After the flood
26 Oct 2007
Topics: Flood, Risk management, Business continuity, Kitemark®
This summer saw major floods hit the UK, from Yorkshire and Gloucestershire to Humberside and Lincolnshire. As well as bringing misery to thousands and causing billions of pounds worth of damage, these incidents also highlight valuable lessons that can help to minimize the risk of future flood disruption.
The most important lesson of all is that old Scout motto: "Be prepared". The first step for homeowners and companies, says Katharine Evans, policy manager for flood incidence at the Environment Agency, is to find out whether your property is in an area at risk of flood. This part's easy: the Environment Agency's website (www.environment-agency.gov.uk) offers a postcode search facility that instantly tells you whether you're at risk.
If you are indeed at risk, the next step is to prepare. For businesses, this means having a robust business continuity plan in place ? and this is where many firms fell short this summer.
"For quite a few companies, it would appear that the damage has been made much, much worse because they had inadequate ? or in some cases didn't have any ? back-up plans to tide them over while their business premises were drying out," says Malcolm Tarling, general insurance spokesman at the Association of British Insurers (ABI).
As well as being left with uninhabitable offices and factories, many companies in the Carlisle area also lost vital information: "Quite a few businesses lost years worth of data," says Evans. This is because they did not back-up their digital records off-site. "You can lose records of customers, who will quite easily go elsewhere if it takes you quite a few months to get back up to speed."
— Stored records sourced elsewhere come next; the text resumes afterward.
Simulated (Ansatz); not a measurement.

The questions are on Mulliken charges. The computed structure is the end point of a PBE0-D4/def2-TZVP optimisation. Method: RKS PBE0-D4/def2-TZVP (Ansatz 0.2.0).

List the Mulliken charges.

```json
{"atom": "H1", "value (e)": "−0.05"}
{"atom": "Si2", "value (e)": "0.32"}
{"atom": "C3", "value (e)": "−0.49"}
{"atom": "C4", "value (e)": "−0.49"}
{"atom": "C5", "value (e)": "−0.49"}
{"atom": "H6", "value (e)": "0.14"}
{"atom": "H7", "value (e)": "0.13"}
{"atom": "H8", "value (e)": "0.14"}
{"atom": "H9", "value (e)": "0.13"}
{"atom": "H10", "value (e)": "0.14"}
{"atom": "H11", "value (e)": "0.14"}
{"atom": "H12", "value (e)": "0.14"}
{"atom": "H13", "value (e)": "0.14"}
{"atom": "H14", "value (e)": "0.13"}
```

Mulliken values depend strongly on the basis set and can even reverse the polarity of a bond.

Businesses on flood plains need to have a plan in place, both for alternative accommodation, such as rented office space, and for data protection, such as regular offsite back-up. Taking practical precautionary steps can also make all the difference for homeowners.
"Replace wooden floors with concrete floors, consider having electrical sockets further up the wall, above the water line," says Tarling. "That doesn't necessarily make for an aesthetically attractive property, but in an area that floods regularly, these measures can easily save you up to £15,000 in terms of reduced flood costs."
Homeowners should make protecting irreplaceable items such as wedding albums and family videos a top priority, adds Evans: "People don't need to store them on the ground floor if they are at flood risk. If they've got an upstairs bedroom or spare room, valuables are better off stored there."
As well as preparing for the event of a flood, homeowners and businesses alike can also invest in flood protection products that can reduce the amount of water that gets into their property. These products could either keep the water out completely or, in the event of a serious flood, at least buy you time to move valuables, equipment and stock out of harm's way.
BSI runs a Kitemark scheme for both domestic and commercial flood protection equipment ? PAS 1188 Flood protection products. Each part of the scheme covers a specific type of product:
Removable products for installation as barriers across building apertures, such as doors and airbricks. Temporary, freestanding barriers that are assembled close to buildings. Building skirt systems.
The product tests are carried out in partnership with HR Wallingford, a consultancy that specialises in physical modelling work, in a purpose-built facility.
"The tests in all three parts of the standard are essentially the same," says Lee Neale, Kitemark scheme manager.
"HR Wallingford does a static water leakage test; a wave leakage test; and a current leakage test ? BSI also assesses against the factory production and control requirements of the standards."
The Kitemark scheme covers products that protect from flooding up to a depth of 0.9 metres. When floodwater rises above a metre for a long period of time, it is better to let it into a property, otherwise the build-up of water pressure against the building exterior can do serious structural damage.
The Environment Agency supports the Kitemark scheme and provides a list of Kitemark-certified flood protection products on its website. Mary Dhonau, national director of the National Flood Forum and a past flood victim herself, also approves of the scheme.
"The end-user needs to know that what it says on the packet actually works," she says.
Indeed, the Walham power station in Gloucestershire was saved from flooding by a Kitemark-certified flood protection product this summer ? dramatically reducing the amount of potential disruption in the area.
What is the government doing to protect properties from future flood damage?
"Our business is about long-term strategies," says Evans at the Environment Agency. These include pushing for changes in farming practices (which can affect the impact of future floods) and upgrading coastal and river defences.
With winters getting wetter, the sea level rising and the south-east of England sinking at a rate of approximately two millimetres a year, the government certainly has its work cut out.
Tarling says that the insurance industry ? which dealt with nearly 50,000 claims as a result of the two flood incidents this summer ? will keep on providing flood insurance, so long as the government continues to invest in flood defences.
"The UK is pretty unique in the world in making flood insurance widely available in the private market," he adds.
However, Tarling says that insurers have one further ? and crucial ? piece of advice for the government, as well as property developers: Don't build on a flood plain.
"Insurance is against the possible and the likely, not the inevitable," he says.